April 23rd, 2012
10:48 AM ET
Confession time: If someone told me a show that was equal parts "The West Wing" and "The Larry Sanders Show" was forthcoming, I'd already be intrigued.
Throw in Julia Louis-Dreyfus and a strong supporting cast, including Anna Chlumsky, "Arrested Development's" Tony Hale and "Upright Citizens Brigade" vet Matt Walsh, and it's hard to see how it can miss.
Sunday night's premiere episode definitely lived up to its potential. This being a comedy, you have to guess that Louis-Dreyfus' Vice President Selina Meyer is not going to be an idealized figure like Martin Sheen's President Josiah Bartlett by any stretch of the imagination.
At the same time, she's thankfully not a clone of Amy Poehler's Leslie Knope from "Parks and Recreation," either. (She's also not "Seinfeld's" Elaine Benes, for that matter.)

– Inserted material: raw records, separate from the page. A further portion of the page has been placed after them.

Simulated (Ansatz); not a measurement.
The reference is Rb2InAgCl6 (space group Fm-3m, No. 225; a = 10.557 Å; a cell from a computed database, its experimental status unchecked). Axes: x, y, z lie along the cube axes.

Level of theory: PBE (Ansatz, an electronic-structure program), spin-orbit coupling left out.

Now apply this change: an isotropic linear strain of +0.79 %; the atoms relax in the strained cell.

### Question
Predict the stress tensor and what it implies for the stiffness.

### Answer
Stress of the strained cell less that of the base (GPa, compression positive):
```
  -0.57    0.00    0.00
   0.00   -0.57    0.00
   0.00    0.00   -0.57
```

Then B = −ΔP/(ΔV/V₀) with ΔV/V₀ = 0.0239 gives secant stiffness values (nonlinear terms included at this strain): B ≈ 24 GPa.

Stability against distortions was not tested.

Vice President Meyer is constantly on the verge of avoiding some kind of crisis or another, and just trying to keep her head above water. The job of vice president, of course, can be a thankless task, and this "Veep" is certainly keenly aware of that.
Chlumsky and Hale, as Selina's two most trusted staffers, Amy and Gary, provide a great balance as the overachiever and the less-than-competent.
An early moment where someone made a throwaway joke using the word "retard" ended up coming back to haunt Selina when she repeated it in a speech (at an event the president ditched, and she didn't even want to attend, anyway).
The next thing you know, Selina had to apologize for her gaffe and her staff is fielding calls from press and others. In the midst of a meeting with a representative for the mentally challenged, she learns that Amy accidentally signed her name instead of Selina's on a condolence card, and leaves the meeting to chew out Amy - then returns to the meeting right back in gracious-vice-president mode.
Amy ends up agreeing to a date with Jonah, the unctuous liaison to the president, in order to get a new card to save face.
There were definitely some big laughs in this show – though not non-stop laughs by any means – and I really like its unvarnished, unglamorous treatment of material we've seen quite a few times before. The big question is whether the laughs can be consistent. With the talent involved, I'm pretty confident it will.